The oftentimes overwhelming task of maintaining comprehensive and up-to-date job descriptions has led many HR professionals to choose more generic cut-and-paste job descriptions as an alternative. Unfortunately, the time and effort saved in managing these generic job descriptions can lead to a multitude of unintended consequences.
Job descriptions are the foundation of many HR functions including recruiting, performance and pay-for-performance compensation. A clearly defined job description can help HR better evaluate potential and current employees and pinpoint the critical elements that differentiate between successful and unsuccessful job performance. It outlines the position, not only the duties and responsibilities of the job, but also what behaviors, values, and goals the company expects the employees to uphold. A well-defined job description can help attract the right talent, lead to accurate and actionable employee evaluations, and support a pay-for-performance compensation plan.
Generic job descriptions and job titles can also leave HR and employees in the dark when it comes to career laddering. If companies do not specify the differences between jobs, it will lead to confusion about what promotional opportunities an employee may have. When growth potential is unclear, it can make employees despondent and may push good employees right out the door.

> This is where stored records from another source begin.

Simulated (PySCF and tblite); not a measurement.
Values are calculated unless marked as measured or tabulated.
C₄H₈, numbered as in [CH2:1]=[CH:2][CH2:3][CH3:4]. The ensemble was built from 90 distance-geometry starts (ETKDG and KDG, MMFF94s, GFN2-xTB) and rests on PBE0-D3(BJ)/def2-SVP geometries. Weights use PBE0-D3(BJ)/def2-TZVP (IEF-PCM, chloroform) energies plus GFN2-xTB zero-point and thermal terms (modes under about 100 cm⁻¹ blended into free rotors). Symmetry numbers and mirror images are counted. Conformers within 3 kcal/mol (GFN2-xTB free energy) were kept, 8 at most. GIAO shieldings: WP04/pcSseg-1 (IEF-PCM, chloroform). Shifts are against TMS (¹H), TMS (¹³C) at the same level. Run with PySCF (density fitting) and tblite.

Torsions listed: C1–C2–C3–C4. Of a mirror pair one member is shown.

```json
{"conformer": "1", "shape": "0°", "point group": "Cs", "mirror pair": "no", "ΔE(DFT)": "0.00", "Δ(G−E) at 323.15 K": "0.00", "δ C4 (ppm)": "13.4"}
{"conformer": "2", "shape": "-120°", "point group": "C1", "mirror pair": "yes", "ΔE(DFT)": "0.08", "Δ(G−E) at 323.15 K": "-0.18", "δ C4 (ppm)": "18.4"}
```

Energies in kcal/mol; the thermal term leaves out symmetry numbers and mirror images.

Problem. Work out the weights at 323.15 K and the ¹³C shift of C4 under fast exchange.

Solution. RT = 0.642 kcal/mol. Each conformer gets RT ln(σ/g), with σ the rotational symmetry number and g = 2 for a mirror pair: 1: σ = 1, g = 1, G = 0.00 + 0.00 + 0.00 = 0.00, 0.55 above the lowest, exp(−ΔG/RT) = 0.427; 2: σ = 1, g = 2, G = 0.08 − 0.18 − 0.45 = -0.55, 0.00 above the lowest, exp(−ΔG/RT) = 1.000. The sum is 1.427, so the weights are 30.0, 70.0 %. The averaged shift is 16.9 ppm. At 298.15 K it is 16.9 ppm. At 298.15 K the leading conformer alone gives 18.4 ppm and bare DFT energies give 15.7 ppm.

Job descriptions aren’t just useful when recruiting, evaluating employee performance, and determining compensation, they can also mean the difference between winning and losing a lawsuit. While most HR professionals will go their entire career without having to step foot in a court room to defend their hiring or firing decisions, some will have to show compelling evidence to back their choices. The Americans with Disabilities Act (ADA) for example, was established to help protect those with disabilities from being discriminated against in the workplace. Although the ADA does not require job descriptions, it does require that applicants and employees are able to perform the “essential functions” of the job, with or without reasonable accommodation. The Equal Employment Opportunity Commission (EEOC) who oversees the law, has said that one of the documents the agency will look at when determining essential functions are job descriptions written before an employer advertises to fill a job opening. Therefore, companies are encouraged to accurately and precisely reflect their essential functions in some way, and a generic description is not the best way to do that. Having accurate, detailed, and up-to-date job descriptions can be the best evidence in defending against damaging litigation.
There are no quick fixes in HR management especially when it comes to job description management. However, if an organization wants an effective recruiting, performance, compensation, communication, and legally-defensible document, there is no substitution for a clearly defined job description. While the process can be time consuming, the benefits more than justify the investment.